Okay, River, thanks for educating. I think you have a healthy approach to this--even though your thoughts about sex seem to want to dwell on romantic love only, you don't expect the same of your partner.
That is not quite right. I choose to focus my thoughts on sex towards the romantic channels. That is a choice.
One of the ways I implement that choice is by not looking at porn, which tends to direct them in another direction. This does not entirely stop the process of sometimes thinking about objectising sex, but over time it makes it happen less often, and for two reasons.
Firstly, by not looking at porn, I do not get those porn-provoked sexy thoughts, which in my experience never involve loving relationships
Secondly, the less often my thoughts go there by my direction (looking at porn), the less often my mind drifts that way at random.
I think that's good, because nobody can or should expect to control their partner's thoughts.
No, but on areas where we feel there is a moral issue we might expect a partner to take responsibility for controlling their own thoughts, as far as is possible.
If Mrs. Cheesehead really is asking that Mr. Cheesehead keep all his "thinking about sex to the context of loving relationships, with her and with others," (we'll have to ask her if that's what she meant) then she is asking something impossible.
Mr. Cheesehead can't keep all his thinking about anything to the context of anything. We can't control what we think about, and if we try, we're just pathologizing perfectly normal brain processes.
Again, only partly true. We cannot control the thought that comes out of the blue, but we can do a huge amount to control what kinds of thoughts we have over a period of time. If the wife believes that sex outside of love is wrong (as opposed to simply being a choice), then it is entirely consisent with that if she says "I prefer you not to use porn because it encourages inappropriate thoughts".
To feel the force of this, suppose (contrary to what we are talking about here) that what was being looked at was child porn, for example. One reason some people object to its existence is that they feel it encourages inappropriate thoughts, and that in turn those thoughts encourage inappropriate actions.
We can have boundaries about what kind of actions we will tolerate from our partners in relationships, but it is not reasonable to have boundaries about their thoughts.
Again, if you mean casual thoughts, I agree.

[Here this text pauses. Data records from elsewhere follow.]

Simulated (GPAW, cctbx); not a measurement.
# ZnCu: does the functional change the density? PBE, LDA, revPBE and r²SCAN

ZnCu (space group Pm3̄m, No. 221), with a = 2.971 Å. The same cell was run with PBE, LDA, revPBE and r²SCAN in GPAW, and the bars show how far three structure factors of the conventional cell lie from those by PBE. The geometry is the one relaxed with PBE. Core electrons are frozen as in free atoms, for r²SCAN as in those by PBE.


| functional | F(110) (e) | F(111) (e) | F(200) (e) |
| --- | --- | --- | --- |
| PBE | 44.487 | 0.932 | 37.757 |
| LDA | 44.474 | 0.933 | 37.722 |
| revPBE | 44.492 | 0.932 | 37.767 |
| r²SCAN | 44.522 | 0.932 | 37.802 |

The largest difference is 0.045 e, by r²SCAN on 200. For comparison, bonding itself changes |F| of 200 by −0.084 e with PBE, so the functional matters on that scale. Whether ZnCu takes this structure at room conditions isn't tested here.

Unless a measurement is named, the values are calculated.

If you mean thoughts that are actively encouraged by the partner seeking after those thoughts then it can be entirely reasonable. Again, think about the position with child porn, if you believed it made the corresponding actions more likely.
And now think back to the mainstream internet porn we were discussing. Many people (some feminists and some others) believe that porn objectises women, by which they mean that looking at porn makes the viewer more likely (in their opinion) to treat women as objects in future. Someone who honestly believes that would be quite reasonable if they said to a partner that it was behaviour that was unacceptable to them.